Here in the temperate coastal rainforest, the average winter temperature generally rises to around 8 degrees Celsius. Winter here means dramatic skies, rain (sometimes falling sideways), impressive swell…and bursts of sunshine. Storm watching season is as much about the weather as it is about how frequently and quickly it can change. All you have to do is be present to witness it.

the science of storm watching

What makes Tofino such a storm watching hot spot? One factor is our exposed coast, with no landmass between here and Japan. This places Tofino in the unique position of experiencing the wind that builds up over distance, giving us those beautifully bent krummholz-shaped trees along the coast and waves that will roll in at up to 20 feet in height.

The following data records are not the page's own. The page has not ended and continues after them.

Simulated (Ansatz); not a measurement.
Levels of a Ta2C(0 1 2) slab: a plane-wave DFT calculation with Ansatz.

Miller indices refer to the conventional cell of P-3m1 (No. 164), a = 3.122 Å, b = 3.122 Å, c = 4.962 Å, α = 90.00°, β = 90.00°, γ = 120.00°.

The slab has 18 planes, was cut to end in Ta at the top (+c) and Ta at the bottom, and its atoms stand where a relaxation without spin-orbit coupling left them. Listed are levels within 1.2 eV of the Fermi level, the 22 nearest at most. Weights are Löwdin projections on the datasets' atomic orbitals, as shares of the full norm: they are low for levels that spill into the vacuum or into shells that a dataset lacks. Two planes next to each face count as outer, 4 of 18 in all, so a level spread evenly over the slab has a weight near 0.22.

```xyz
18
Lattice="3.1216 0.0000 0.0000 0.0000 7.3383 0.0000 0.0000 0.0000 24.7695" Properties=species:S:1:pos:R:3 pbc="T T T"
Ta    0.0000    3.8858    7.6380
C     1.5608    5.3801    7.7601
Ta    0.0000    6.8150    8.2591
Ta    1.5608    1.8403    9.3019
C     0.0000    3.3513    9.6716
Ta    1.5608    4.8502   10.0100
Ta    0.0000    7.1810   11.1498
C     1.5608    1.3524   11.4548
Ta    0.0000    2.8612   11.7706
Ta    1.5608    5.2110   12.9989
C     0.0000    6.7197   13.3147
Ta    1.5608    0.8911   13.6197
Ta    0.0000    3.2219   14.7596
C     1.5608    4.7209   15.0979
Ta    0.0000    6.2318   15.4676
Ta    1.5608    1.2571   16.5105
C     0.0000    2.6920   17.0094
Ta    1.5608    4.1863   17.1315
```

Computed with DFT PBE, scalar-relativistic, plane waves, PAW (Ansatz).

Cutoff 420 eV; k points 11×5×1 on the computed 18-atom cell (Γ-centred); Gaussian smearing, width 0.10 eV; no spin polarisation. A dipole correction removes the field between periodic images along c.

Despite our water temperature getting no warmer than 15 degrees Celsius, the ocean releases heat and moisture. This moderates the temperature on our coast, keeping most of our winter days snowless. The interaction of this warm ocean air with the colder upper air masses “energizes” the lows. Our storms generally originate in the Aleutian Low, situated by the Aleutian Islands in the Bering Sea by Alaska. As this low intensifies, what we get is rapidly falling pressures and strengthening winds. Add to that some intense rainfall, and you’ve got Tofino winter storm watching conditions.

how to winter storm watch

Storm watching is a season, an activity and a passive pursuit simultaneously. This gives you license to enjoy it however you want! Here are some of our favourite ways to get in some Tofino storm watching:



  • Lean into the wind at Chesterman Beach. This is the beach where it all began, when the McDiarmid family enjoyed storm watching so much that they built the Wickaninnish Inn in 1996 with the confidence that others may want to storm watch, too. And they still do, especially from the 270 degree perspective of the beach and ocean at The Pointe Restaurant.
  • A little further south, Cox Bay Beach is known to see the biggest waves. Take in the storm outside, or in comforting warmth with some food and beverage in The Great Room at Long Beach Lodge Resort.
  • The deck of the Kwisitis Visitor Centre, within Pacific Rim National Park Reserve, overlooks the large bay of Wickaninnish Beach. The views are always spectacular and the wind is always strong. Dress in layers and take in the sea spray!

And that’s just a headstart. It wouldn’t be fun if we revealed every storm watching spot, would it?

practice safe storm watching

You hear the gales howling outside, see the waves rooster tailling, and want to get out there and up close. We get the excitement - and recommend these simple safety rules that all responsible westcoasters respect:

  • Dress for success, which in this case means staying relatively dry.  Sturdy gumboots, a waterproof jacket and even rainpants (they work!) will do the trick.
  • Check the tide. It can rise fast, going right up to the foreshore.   Water has incredible force and this is how those giant pieces of driftwood end up strewn across the beach.  And those logs outweigh you.
  • Avoid standing on tidal rocks.
    • We’ve all seen great photos from this vantage point, but unless you possess superpowers and a desire to swim fully clothed in cold seas, we recommend staying well upland, beyond the reach of even the biggest rogue waves.

    Stay dry-ish, stay safe, and enjoy your Tofino storm watching.